Beyond internet activism
By Mong Palatino
August 8, 2013
The opposite of internet activism is not street activism but no-activism. Online petitions and political hashtags are indispensable in the campaign for change while non-action is a convenient option that only serves the interest of status quo.
Internet activism is sometimes equated with impotence but at least it exists. There are no TV activists and newspaper activists but there are internet activists. Why is this so? Because corporate ownership of mainstream media has made it impossible for the people to dictate the agenda in major media networks. Meanwhile, the internet has become truly social by allowing the people to create and exchange cyber tools that can be used for political purposes.
We are still in the stage of experimentation on how the internet can be redirected and reshaped to serve the community. Various forces are still competing for dominance in the online world at a time when corporate conglomerates and government bodies are not yet able to impose an absolute hegemony on how we use and practice the potential of the internet technology.
Indeed, because of intensified militarization and commodification, the internet has become a more dangerous place than ever where the space for independent thought and practice is under threat. But since total government regulation is still unenforceable at the moment, this technology should not be easily surrendered to the enemy. The internet-plus-activism equation must be continually pursued.
And the undeniable fact is that among the most resolute and creative practitioners of internet activism in the country are the militant activists of the parliament of the streets. They have been consistently maximizing the most effective social media tools to promote their causes and recruit members. They have successfully initiated several campaigns that combine the offline and online to make a greater political impact such as the text jokes at the height of Edsa Dos, Hello Garci ringtones, and disappearing Facebook profiles. Activists are as tech-savvy as they are often caricatured to be grim and determined. Connecting, networking, collaborating, crowdsourcing – these are actually popular keywords of traditional activism.

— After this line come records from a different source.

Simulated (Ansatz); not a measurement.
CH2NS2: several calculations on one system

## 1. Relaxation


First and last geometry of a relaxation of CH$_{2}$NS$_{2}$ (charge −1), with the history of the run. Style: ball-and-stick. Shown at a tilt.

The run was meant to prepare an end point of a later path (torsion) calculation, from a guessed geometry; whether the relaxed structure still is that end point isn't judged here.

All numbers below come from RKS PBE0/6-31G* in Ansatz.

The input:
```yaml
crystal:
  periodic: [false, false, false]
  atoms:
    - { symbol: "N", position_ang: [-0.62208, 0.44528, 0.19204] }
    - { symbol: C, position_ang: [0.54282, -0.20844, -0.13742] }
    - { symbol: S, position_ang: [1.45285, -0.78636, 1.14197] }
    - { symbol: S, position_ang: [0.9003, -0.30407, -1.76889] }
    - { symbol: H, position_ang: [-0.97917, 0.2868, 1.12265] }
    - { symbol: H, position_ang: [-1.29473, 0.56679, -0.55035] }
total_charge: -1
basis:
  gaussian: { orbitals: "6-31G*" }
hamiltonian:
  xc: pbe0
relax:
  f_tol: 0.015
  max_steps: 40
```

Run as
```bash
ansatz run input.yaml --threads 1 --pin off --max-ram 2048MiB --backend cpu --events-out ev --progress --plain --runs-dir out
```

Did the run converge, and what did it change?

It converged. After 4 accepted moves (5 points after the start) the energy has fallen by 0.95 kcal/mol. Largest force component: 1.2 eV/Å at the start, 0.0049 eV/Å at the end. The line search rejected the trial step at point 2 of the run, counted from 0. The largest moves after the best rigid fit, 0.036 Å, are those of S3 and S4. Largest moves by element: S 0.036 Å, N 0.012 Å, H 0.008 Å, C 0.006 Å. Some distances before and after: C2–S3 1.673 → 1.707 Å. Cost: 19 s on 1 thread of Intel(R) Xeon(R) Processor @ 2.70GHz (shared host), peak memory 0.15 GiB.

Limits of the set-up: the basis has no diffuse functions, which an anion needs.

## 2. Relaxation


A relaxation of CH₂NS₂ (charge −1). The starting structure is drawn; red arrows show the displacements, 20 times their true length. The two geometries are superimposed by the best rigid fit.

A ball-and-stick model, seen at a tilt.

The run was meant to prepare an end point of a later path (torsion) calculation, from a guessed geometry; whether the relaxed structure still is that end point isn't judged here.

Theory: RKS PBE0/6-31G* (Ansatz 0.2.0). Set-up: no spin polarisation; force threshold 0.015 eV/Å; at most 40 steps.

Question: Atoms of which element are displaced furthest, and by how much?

Internet activism became a real reality not because activists have stopped shouting and marching in the streets in order to join the so-called virtual rallies in wired world. On the contrary, activists continued to ‘occupy’ the streets while they actively shared apps and status updates online. In other words, offline activism is inevitably online as well. This is internet activism. This is activism in the 21st century.
But what separates activists from internet worshippers is the belief of the former that what really matters in the end is the political empowerment of the people. And to do this, the grassroots must learn to struggle and fight for broader political goals. They must organize not just their inbox but the whole society.
Unfortunately, there are self-proclaimed internet activists who also claim to empower the citizens but emphatically reject politics. They simply want the magic of IT to deliver the message minus the radical threat of politics. They aim to restrict the scope of internet activism by focusing on issues that can be accommodated by mainstream media. Their political strategy consists of dismissing street politics and depoliticizing the content of internet activism, or what is left of it. They engage in infinite conversations about peripheral social issues, or political concerns that do not address the roots of injustice and inequality in society. They gossip about the lifestyle of the rich, they ridicule the poor, and they assuage their guilt by lampooning corrupt politicians and shady public characters.
This brand of internet activism is embraced by closet conservatives, pseudo-reformists, and even by politicians who pretend to be social media enthusiasts.
Politics-less internet activism, not internet activism, is the problem that must be dealt with decisively. The challenge should not be simply about exhorting the netizens to support the masses but to restore politics proper in online activism.
What’s the use of persuading a Twitter user to attend an offline event organized by the state to distract the attention of the public and weaken the fighting enthusiasm of the online citizens? There is little to celebrate if netizens turned off their gadgets and integrated in the communities just so that they can spread the doctrine of cash transfers and self-demolition. This is activism that disempowers the poor and it should be outrightly rejected.
Internet activism must remain political, subversive or revolutionary even. If necessary, it must not be afraid to cut links with corporate sponsors, state functionaries, and knowledge-producing institutions to promote digital democracy. It must aggressively espouse the truth even if it would disrupt the comforts of the networks and even if it would contradict popular opinion. Otherwise, it would degenerate into a useless but arrogant drone.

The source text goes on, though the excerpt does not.